The absolute basic mathematics that is required to understand basic ML/DL are calculus, linear algebra, probability and some convex optimisation. We are all aware of that.
But ML and DL has become a vast field both in breadth and depth. A single person can’t understand the field entirely. There are specialistions and sub-specialisations and further more.
If you work in a branch of ML/DL research where some other math fundamentals are needed to understand research papers and do innovative research, can you mention your field of work and the math fundamentals that are required to gain entry into your field?
how about nonlinear optimization? Best way to go if you want convergence guarantees of algorithms. Concepts like duality, conjugate functions, convexity + dealing with constraints etc. are all over the place. Bertsekas is a good reference.
Measure theory, differential geometry and optimal transport are great fields if you are going for theoretical ML.
How exactly is differential geometry applicable in ML?

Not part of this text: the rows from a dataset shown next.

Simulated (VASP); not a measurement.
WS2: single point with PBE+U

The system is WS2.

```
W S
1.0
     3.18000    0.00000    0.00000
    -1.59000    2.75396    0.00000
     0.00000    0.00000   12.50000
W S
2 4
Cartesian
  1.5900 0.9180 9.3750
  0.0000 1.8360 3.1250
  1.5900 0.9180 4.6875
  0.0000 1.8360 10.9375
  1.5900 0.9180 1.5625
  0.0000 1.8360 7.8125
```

Maybe if you could be more specific…
Oh, almost forgot, this kind of questions should be posted on r/learnmachinelearning or r/mlquestions or the sticky thread
Geometric deep learning is a relatively small but growing field heavily based on group theory and representation theory. My own research on the subject was quite foundational/general and also required differential geometry, gauge theory, harmonic analysis, and functional analysis. Everything centered around equivariance; bulding problem-dependent local/global symmetries into the network architecture in order to make use of weight sharing and reduce the amount of data needed for the network to learn.
I’m looking into a problem in this area now. I’m currently looking at the paper Equivariant Neural Rendering, but it doesn’t seem very sophisticated. Can you recommend any better geometrical approaches to the novel view synthesis problem? Over the past few days I have been reading a lot by Hinton about how CNNs are bad at geometry, but his own preferred solution of Capsule Networks doesn’t seem to scale very well.
I’m an undergraduate and I was first introduced to this field 2 years ago through a blog post on gauge equivariant cnn’s. I used to work at the time as a SE but the elegance of it all made me go back to college. You have any recommendations for projects at the undergrad level or people/programs to reach out to? (I have a thesis class next semester and I’d really love to do it on GDL)
Measurement theory, causal inference, Bayesian stats, the whole megillah.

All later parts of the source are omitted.